For many Indian Muslims, Osama and Al Qaeda have always been a creation, even if they physically existed, of the intelligence czars of the CIA and the Mossad of Israel to fight wars, first against the Soviets and then against Muslim nations. This view finds echo even in the aam Indian Muslim’s reaction to Osama’s death at American hands. It has been expressed resoundingly by a Lucknow-based Urdu daily, Waris-e-Awadh, which headlined its lead story on Osama’s death, ‘America ne Khud ka Tarasheeda But Tod Dala (America Destroys the Idol it had Itself Fashioned).’ Talking of Urdu newspapers, it is interesting to note the difference in tone between prominent dailies based in the North and those from the South. Most prominent dailies in the North, like Urdu Sahara, Sahafat, In Dinon, Aag and Awadhnama are owned, controlled, edited or influenced by Shias. They have covered the event extensively but in rather neutral tones. They also underplayed the Shahi Imam’s rhetoric. Most prominent Urdu dailies from the south, on the other hand, are controlled by Sunnis—like the Inquilab, Urdu Times, Siyasat, Munsif, Rehnuma-e-Dakkan and Salar. Their coverage is even more extensive, the headlines and reporting more charged and loaded against US, and their portrayal of Osama is tinged with a bit of sympathy. All said, I have yet to meet an Indian Muslim who approves of bin Laden’s violent methods or hear about an Urdu publication supportive of them.

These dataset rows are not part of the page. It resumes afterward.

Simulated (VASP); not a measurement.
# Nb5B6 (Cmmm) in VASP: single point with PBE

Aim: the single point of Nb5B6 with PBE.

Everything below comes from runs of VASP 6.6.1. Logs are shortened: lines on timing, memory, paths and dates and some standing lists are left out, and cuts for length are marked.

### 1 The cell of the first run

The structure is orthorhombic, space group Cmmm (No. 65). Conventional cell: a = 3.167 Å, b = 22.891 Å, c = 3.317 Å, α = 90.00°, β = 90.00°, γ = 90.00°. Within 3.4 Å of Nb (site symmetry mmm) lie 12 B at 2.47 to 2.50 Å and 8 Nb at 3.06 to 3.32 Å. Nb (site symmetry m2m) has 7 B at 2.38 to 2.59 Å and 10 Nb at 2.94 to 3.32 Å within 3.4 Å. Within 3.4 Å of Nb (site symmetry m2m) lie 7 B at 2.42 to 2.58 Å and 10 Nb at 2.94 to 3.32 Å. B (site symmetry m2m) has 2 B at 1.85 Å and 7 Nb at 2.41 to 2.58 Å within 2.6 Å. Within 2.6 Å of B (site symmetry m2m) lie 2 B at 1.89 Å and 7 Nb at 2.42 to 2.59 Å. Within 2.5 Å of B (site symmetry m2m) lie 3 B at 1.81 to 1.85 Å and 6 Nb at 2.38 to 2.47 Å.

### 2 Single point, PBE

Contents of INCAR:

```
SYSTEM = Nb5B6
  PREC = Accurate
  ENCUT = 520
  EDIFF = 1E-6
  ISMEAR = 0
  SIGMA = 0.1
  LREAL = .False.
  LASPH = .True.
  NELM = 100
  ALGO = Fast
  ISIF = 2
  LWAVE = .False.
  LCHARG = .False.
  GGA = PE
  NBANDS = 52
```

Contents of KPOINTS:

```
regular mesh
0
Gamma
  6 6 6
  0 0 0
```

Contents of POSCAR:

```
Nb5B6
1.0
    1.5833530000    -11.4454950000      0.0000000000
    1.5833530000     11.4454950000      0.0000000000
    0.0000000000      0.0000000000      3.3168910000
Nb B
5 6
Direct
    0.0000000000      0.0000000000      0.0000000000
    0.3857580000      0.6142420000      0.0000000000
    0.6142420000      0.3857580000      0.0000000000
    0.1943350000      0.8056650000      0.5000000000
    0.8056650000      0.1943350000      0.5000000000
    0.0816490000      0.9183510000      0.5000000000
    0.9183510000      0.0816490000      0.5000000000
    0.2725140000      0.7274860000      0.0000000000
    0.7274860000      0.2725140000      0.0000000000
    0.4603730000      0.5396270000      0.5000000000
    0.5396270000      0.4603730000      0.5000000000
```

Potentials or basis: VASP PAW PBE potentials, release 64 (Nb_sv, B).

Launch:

The book ‘Muslims and the Media Images: News versus Views’ edited by Ather Farouqui, has some interesting observation made by the leading Indian journalist that needs to be brought out in popular discourse.

This book is divided into four parts: English Media: Image and Depiction; Transcending Boundaries; Muslim Journalism: A Phenomenal Dichotomy; and Popular Images and the Story of Stereotypes. There is an inevitable overlapping of themes between articles so all those that are thematically interlinked follow each other in succession.

Outlook editor, Vinod Mehta’s essay entitled ‘Muslims and Media Images: Where Things went Wrong’ has two main points. One with regard to Muslim’s expectations from the so called mainstream media and they expect all unbiased non-Muslims to promote the Muslim cause. He says that the expectations of the Muslim community are misplaced because Indian media faces may compulsions and challenges in their depiction.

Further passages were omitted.